Tuesday, March 13, 2007

The Red Wednesday

"Give me your fiery red color,
and take back my sickly pallor."

The eve of the last Wednesday of the year (in Iranian calendar) marks a familiar event: "Charshanbe Suri" (or more correctly, "Chaharshanbe Suri"). Charshanbe Suri, which literally means "Red Wednesday", is celebrated with lighting bonfires and using firecrackers. People go to streets, gather in groups, sing and dance.
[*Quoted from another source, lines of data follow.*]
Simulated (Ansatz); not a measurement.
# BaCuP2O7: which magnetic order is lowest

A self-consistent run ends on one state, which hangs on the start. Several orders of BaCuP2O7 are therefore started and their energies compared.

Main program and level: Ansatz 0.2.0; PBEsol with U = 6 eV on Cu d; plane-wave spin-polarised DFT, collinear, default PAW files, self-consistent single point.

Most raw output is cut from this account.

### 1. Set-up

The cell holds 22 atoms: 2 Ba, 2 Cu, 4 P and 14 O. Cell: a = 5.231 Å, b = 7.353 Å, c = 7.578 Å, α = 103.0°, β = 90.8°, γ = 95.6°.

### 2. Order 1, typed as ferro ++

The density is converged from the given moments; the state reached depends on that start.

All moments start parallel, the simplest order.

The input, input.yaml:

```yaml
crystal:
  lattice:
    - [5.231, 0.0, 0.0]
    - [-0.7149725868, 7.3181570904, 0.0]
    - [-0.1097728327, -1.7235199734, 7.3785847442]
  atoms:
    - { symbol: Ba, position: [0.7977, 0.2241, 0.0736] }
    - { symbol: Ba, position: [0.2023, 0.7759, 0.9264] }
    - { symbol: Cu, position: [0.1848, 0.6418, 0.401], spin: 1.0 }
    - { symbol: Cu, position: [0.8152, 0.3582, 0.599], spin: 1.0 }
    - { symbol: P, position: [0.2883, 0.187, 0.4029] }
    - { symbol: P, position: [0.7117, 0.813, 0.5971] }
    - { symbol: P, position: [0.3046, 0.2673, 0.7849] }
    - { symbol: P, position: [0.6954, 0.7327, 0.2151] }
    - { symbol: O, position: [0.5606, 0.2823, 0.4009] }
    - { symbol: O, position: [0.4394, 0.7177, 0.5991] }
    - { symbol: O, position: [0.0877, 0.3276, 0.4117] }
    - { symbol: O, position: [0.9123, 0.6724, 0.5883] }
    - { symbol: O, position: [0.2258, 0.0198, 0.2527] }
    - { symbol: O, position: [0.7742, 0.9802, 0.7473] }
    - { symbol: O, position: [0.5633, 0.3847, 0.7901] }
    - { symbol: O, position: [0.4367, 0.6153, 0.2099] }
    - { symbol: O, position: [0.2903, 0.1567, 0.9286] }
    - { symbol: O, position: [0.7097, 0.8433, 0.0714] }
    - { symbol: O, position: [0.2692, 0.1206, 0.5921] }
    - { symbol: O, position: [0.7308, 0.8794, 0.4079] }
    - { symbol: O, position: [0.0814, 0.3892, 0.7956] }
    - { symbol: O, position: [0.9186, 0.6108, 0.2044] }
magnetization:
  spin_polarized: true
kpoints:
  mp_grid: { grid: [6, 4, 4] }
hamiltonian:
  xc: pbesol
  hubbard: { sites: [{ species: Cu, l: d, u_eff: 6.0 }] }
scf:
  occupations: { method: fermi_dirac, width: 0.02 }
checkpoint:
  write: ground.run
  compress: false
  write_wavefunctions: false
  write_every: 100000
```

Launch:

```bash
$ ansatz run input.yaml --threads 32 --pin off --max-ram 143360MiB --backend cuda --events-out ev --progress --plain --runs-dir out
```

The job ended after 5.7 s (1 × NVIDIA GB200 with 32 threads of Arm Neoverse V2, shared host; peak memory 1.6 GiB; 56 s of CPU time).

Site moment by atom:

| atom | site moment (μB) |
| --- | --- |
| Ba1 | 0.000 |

A major tradition is jumping over fires and singing "Sorkhie to az man, zardie man az to". A literal translation would be "Your redness is mine, my yellowness is yours." I found the above translation more interesting, "Give me your fiery red color, and take back my sickly pallor." I was going to write on the origins of the festival here, but I think my information on the subject is not complete and I don't want to post incorrect information to my blog. As far as I know, today's form of the festival does not seem to adhere completely to ancient Iranian beliefs. Ancient Iranians respected fire deeply and would not jump over it. The true festival of Fire, "Sadeh", is far different than Charshanbe Suri. However, the tradition, even in its today form, is very old and it does not have any religious significance. Today, Iranians with different religious backgrounds, Zoroastrians, Christians, Jews, Muslims, atheists and others take part in the festival as a completely secular event.

In recent years, Charshanbe Suri has become quite a dangerous event. Last year, I went to Gisha, one of the major centers in Tehran people usually go to on this night. It was an experience much like being in a real battle front. The constant sound of Firecrackers bursting was much like the sound of bombs. As we left the place, I saw riot police coming to attack people.

Charshanbe Suri is not very much liked by the Islamic regime (and that's why I like it!). Maybe that's because on this night a lot of people gather and go completely out of control. In fact, the night before the last Wednesday of the year is one of the few occasions in which the Islamic Republic laws practically are not applied. Many women go to public places without the Islamic hejab (Islamic cover) dancing and singing with men.

This year my Esperantist friends and I went to a private garden for the festival (and one day earlier; the festival is now expanded in many days and other days are much safer than the "red Wednesday"!). Among many other things, we sang a few Esperanto songs together. It was a wonderful night.